Having the UI canvas with just a camera should not be too much even for a potato. I mean what do you want to do with the main thread that would justify optimizing this? Do you want to run it on phones? I don’t really see that part as a bottleneck for your project.

I think that if it works and you don’t really need the extra tiny bits of performance, you should keep it that way because handling inputs is a pain and time consuming :slight_smile:

Speaking of inputs, some camera inertia would be a nice improvement on your controls imo :wink:

Thanks :slight_smile:
Yes I think we can both agree that leveraging the “onscreen canvas” for movement/input is probably a good idea. :slight_smile:

There is no inertia? :face_with_spiral_eyes:

(apologies for late reply, had to jump on a plane to south america to go help a very close relative of mine…and fix a situation … .no kidding)

Sorry I was not specific ^^ There is translation inertia, but when using mouse drag to rotate the view, it feels very stiff (see attached video) and adding some inertia might make it feel better :+1:

No problem haha, sounds like you got quite a situation x)

Dear all,

I’ve finally come round to releasing a first version of those tectonic surfaces (see Icosphere + ROAM; test and questions)

https://adlumens.org/tools-experiments/tectonic-surface/

( and a quick post about it here: Ad Lumens - New Tools/experiments page: Tectonic surface)

I hope you like it!

That was an interesting read, keep up the good work :+1: I must say I expected it to run slower ^^

hey hey :slight_smile:

thanks – well it is reasonably fast because it’s not (yet) doing everything I want it to do. But as of now, what do you think of the quality of the output? in terms of elevation only I mean…

I think large scale features look nice and coherent based on the tectonic simulation! (Still think the mountains are not pointy enough)
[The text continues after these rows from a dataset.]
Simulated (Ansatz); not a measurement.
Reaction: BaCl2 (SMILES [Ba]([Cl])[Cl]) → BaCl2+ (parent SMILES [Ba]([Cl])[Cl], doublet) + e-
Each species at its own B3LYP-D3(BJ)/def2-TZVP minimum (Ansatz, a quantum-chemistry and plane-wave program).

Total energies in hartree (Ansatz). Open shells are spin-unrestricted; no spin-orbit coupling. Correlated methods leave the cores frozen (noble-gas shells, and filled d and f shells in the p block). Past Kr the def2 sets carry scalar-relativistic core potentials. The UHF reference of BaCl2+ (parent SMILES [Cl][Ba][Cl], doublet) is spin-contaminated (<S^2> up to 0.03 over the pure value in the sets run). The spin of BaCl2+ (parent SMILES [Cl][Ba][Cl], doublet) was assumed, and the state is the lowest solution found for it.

The plateauing is a bit weird, but that’s because it is meant to be underwater probably?

Going close to the terrain can lead to high frequency bumps like this:

This might be because of the dimensions I chose (50km radius), that’s less of an issue for 500km :+1:

Thank you!

first image: I think I may have reduced/removed the plateau-ing effect (it is now commented in the code, as I want to introduce it later for [potential] continental .. err.. plateaux; this will not always be present and will depend on intensity of tectonic activity, compound composition, etc and yes, under liquid [not necessarily water])

second image: yes you are right; the displacement “scale” is hardcoded to “10km” for now. So a 20km wide “planet” gets the same as a 5000km one. Which explains those monstrous bumps. One of the things I need to work on :stuck_out_tongue:

re: pointiness. Yes I agree they are rare, but sometimes you get areas similar to this? :slight_smile: In such as case, do you think they are pointy enough (knowing that erosion, etc is not there yet!)

Liquid methane maybe :eyes: ?

I see ^^ it’s fun de try different scales to see how the terrain behaves. I tried 5000km and the resulting terrain is better indeed.

Yes this picture has nice pointy moutains, maybe they are a bit too rare x) If you add some blue color for terrain below the water level it would be easier to find them as well imo :thinking:

Liquid methane maybe :eyes: ?

Oh yes! Otherwise why did I spend so much time working on these :slight_smile:

Although… the numbers above are based on very very very rough phase diagrams, the presence of seas, lakes, glaciers, etc, will be far more based on “let’s just try and make it look good and not too unrealistic” :slight_smile:

I see ^^ it’s fun de try different scales to see how the terrain behaves. I tried 5000km and the resulting terrain is better indeed.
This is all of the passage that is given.